By this point, we no longer had a house manager, so it was on us to liaison with our landlord. This is still the case today.

We also had some roof issues because we’d get water dripping from the ceiling in a couple spots during intense storms. We asked about that as well, but no major fix was ever completed. Just patching at best.

Months passed into the summer, and the mold had not been addressed. The same bathroom shower had poor drainage as well, to which our landlord said to “drill holes.” 

We began noticing other issues more closely that revealed our house was not up to current City of Atlanta codes. We had no working fire alarms. The foundation essentially was piles of bricks and cement blocks that slowly had been shifting as the decades passed, hence why our floors are not flat. 

Heat and cool air didn’t equally get through the house, rendering one bedroom to essentially be plus or minus 20 degrees the outside temperature on a normal day. We had no working gutters, or gutters at all around most of the house. Multiple ceilings have cracks in them. The other bathroom had broken tiles on the floor that were caving in. Our front porch staircase was treacherous at times and absolutely not up to current code. The house has one total exterior electric

This brings us to Fall 2021. Of all those issues listed above, none were fully solved by our landlord, and some were plainly not addressed. One of the bedrooms in the middle of the house we knew was vulnerable to leaks on rainy days, but we weren’t aware how damaging it was until September. One night behind a bed frame, we found an appalling amount of mold on the floor and wall that we just hadn’t found yet. It was enough that it honestly made more sense to tear the whole house down than try and clean it up. A new element for the periodic table was probably living in that room. It was so bad. 

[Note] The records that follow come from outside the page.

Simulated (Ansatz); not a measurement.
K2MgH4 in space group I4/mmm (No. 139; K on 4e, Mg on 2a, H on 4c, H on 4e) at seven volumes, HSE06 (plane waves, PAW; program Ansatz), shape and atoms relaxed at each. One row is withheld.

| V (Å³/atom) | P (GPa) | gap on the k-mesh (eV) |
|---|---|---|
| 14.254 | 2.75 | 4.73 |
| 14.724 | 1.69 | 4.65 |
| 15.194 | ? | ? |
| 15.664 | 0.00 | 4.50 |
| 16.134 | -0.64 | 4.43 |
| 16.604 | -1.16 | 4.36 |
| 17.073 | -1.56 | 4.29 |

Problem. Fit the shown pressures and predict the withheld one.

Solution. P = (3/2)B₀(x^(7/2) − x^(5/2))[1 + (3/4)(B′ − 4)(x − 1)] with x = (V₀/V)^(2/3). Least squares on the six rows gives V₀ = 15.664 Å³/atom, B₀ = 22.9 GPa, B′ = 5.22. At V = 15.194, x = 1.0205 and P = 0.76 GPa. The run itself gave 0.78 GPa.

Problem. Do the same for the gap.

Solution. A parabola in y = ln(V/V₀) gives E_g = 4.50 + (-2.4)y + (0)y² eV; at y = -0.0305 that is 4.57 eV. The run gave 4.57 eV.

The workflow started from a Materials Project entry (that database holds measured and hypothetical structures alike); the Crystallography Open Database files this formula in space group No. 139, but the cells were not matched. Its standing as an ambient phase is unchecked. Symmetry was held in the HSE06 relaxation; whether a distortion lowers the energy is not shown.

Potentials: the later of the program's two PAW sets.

Multiple residents had been having some breathing issues the last couple months, and now we knew why. One promptly took advantage of Tech’s emergency housing and had a much safer room in Woodruff until we reached a solution.

We immediately reported the mold to our landlord, who I’ll note had still yet to fix any of the other major issues we had brought up by this point. Issues are supposed to be submitted through an online portal they track to make sure we pay rent. Our landlord does not check this portal ever.

We knew this was no condition we should be living in, so immediately we began researching other possible housing options we could relocate to mid-semester.  

By the end of September, that room had still not been treated by our landlord, nor any of the other major issues. We decided to seek legal counsel to try and find a way out of our lease, scheduled to end July 2022. Tech does have some counsel on hand, but we could not get anything scheduled fast enough. We wanted out as fast as humanly possible.

At first, we were pretty hopeful we could get out. We could show that our landlord was unresponsive to fixing issues with our house that did not meet City of Atlanta’s criteria for a livable house. To lawyers we told this story to, they seemed optimistic we’d win any
legal battle. 

In Georgia, though, tenants have very, very few rights when it comes to issues like this. Even in a house that clearly is uninhabitable, tenants aren’t allowed to just pack up and leave if their lease doesn’t have a clause for that. Rent has to be paid unless a lease has been altered or voided, no way around it. Until we legally had the green light to leave, we were stuck.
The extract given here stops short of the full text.